I am hoping they will stay in contact for a while. The Australian woman opened an account on Odnoklassniki, posted some friendly pictures of herself and some old family photos and posted her status on the search for her family.

With so many years that have passed since these families have been in contact, exchanging faceless e-mail messages will not keep the connection going for long. Russians, like many English-speaking people, connect on social networks.

Long lost family can be found in the former USSR when the right steps are taken. It takes time and patience but dreams of reconnecting with family can become a reality to anyone.

Nothing like a 1930 gambling arrest to help solve a mystery

For three months, I have been stuck in how to help a woman find her great-grandfather’s brother who came to America in the early 1900s. Nothing I searched on Google nor ancestry.com would lead me to her relative.

Then, I noticed just this week that ancestry.com updated the 1920 U.S. Census records. Just out of curiosity, I searched for the man in the new records.

I hit the jackpot when I noticed an address for a man with the same name, birth year, birth place and arrival year as the man I am searching. The address was three blocks away from where my man got caught illegally gambling 10 years later. Personal details in the census record  for this man matched the information provided in the alien registration form I obtained from the USCIS Genealogy Program.

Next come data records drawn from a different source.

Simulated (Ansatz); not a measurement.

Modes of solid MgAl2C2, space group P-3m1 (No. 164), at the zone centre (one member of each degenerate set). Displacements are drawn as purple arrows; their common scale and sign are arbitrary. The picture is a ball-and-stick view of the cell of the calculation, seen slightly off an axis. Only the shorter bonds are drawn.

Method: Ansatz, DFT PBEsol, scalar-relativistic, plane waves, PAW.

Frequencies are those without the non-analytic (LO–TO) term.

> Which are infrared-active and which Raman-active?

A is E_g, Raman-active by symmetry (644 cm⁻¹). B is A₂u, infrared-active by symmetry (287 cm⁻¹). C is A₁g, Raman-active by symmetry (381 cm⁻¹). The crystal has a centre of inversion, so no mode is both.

So I followed this man’s family to the 1930 Census. I finally found the family living at an address mentioned in the alien registration form.

That gambling arrest made it possible to find this man. He did not stand out among the other men with the same name and birth year who came from Russia in the early 1900s until I found the address near the place of his gambling arrest.

The mystery of where this family went after the 1940 Census is just that. The four children of my man have such common first names, along with a very common surname. I can’t find any of their birth records. Tracking down those children will involve more detective work.

I was stuck once again until I realized the oldest child was born in Russia. That means that she likely applied for American citizenship to make life easier. Or maybe the genealogy gods already know she avoided naturalization by marrying an American man.

So I searched every way possible to find her naturalization records. Nothing, of course, is available on ancestry.com. Then I searched for her mother and several women with the same name, birth year and birthplace were found.

Luckily, the mother applied for naturalization when she lived at one of the three addresses her husband listed on his alien  registration form. I am waiting for an answer from US national archives to see whether her naturalization records are available.

Thanks to the research I’ve done on my family, I know these records will likely have the birth dates, birthplaces and addresses of her adult children when she applied for naturalization.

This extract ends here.